Baubles #1
This is the first in a series of posts I’m calling “Baubles”, shiny things I’ve found in my research or internet-dwelling that I write here for my benefit as much as yours.
The Historical Thesaurus of English
I just learned about this today from a boundary-pushing History Today article about the evolution of swearing in the 1600s. The Historical Thesaurus of English looks a lot more complicated than a typical thesaurus. It’s going to take a little work to figure out how to use it.

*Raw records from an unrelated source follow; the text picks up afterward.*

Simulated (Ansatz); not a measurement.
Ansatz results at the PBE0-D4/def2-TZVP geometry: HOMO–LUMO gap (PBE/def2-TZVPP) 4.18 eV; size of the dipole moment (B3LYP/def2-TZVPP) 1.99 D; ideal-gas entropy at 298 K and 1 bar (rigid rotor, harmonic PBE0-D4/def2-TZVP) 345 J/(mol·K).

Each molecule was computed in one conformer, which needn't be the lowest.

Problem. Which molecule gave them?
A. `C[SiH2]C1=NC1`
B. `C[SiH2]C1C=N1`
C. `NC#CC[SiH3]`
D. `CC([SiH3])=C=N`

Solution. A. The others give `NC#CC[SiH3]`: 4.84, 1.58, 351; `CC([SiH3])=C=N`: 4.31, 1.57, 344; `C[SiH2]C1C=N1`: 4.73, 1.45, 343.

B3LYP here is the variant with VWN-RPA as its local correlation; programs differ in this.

But look! Knowing that in 1528 we had a monk writing “d fuckin Abbot”, and that he was literally talking about the Abbot’s sexual promiscuity, is pure gold.
Family Search
I recently noticed a habit in my writing. Rather than inventing things purely out of nothing, I tend to get more excited about taking old things and making them new again. The mythology of A Season of Shades comes from ancient Mesopotamia and Babylon (up through the period the Talmud was created). A short story I just submitted to a local anthology retells the story of the Guernsey Martyrs. And when I’m trying to come up with the name of a character, I like to find inspiration in my own family tree. I’ve found Family Search to be the most accessible way to dig back through my ancestors.
(You might notice that Family Search is owned by the LDS church. My relationship to that church is complicated. I was raised in it. I have ancestors in it going back about 150 years. The church does a lot of good, like with Family Search, and it also causes a lot of harm, as it did in my case. I am no longer a member. If you don’t come from an LDS background, you might have less luck finding your ancestors on Family Search, because it’s less likely that you’d have Mormon relatives populating your family’s database.)
Phrases
Sometimes I read something so beautiful I think “I wish I had written that.” That came up twice over the last couple days.
The first was in a column by George Will in Voters face the worst presidential choice in U.S. history. I don’t particularly agree with the title; Trump may be among our worst presidential candidates, but I think Harris is, at worst, your garden variety ambitious politician, not much better or worse than the average presidential candidate. That being said, I liked this phrase:
Vance’s scary fairy tales (he calls them “stories”) about kitten-cooking Haitians, etc., are, he says, intended to be didactic. They might be if he, a bristling porcupine of certitudes, candidly demarcated his fictions from reality
Bristling porcupine of certitudes! His beliefs are sharp. He has lots of them. And they’re prickly!
My mind jumps to adjectives before metaphors. But I’m thinking there may be a formula to get from one to the other.
- Think of the adjective.
- Think of other things that evoke that same idea. Nouns. Find one that punches. Ideally, there are more attributes of that other thing that are in common with the thing you’re trying to describe.
- Add another adjective to that noun that intensifies it.
- Put it all together into your “bristling porcupine of certitudes.”
The second shiny phrase is one I ran across (again) this morning. It wasn’t entirely new. It’s in the epigraph of Chapter 6 of A Season of Shades. It’s by George Eliot:
If we had a keen vision and feeling of all ordinary human life, it would be like hearing the grass grow and the squirrel’s heart beat, and we should die of that roar which lies on the other side of silence.
Oof. “That roar which lies on the other side of silence.”
I often frame ideas in terms of a continuum from one extreme to another. The “other side of” construction turns those gradients into circles, like the color wheel. I’m squirreling that away for later.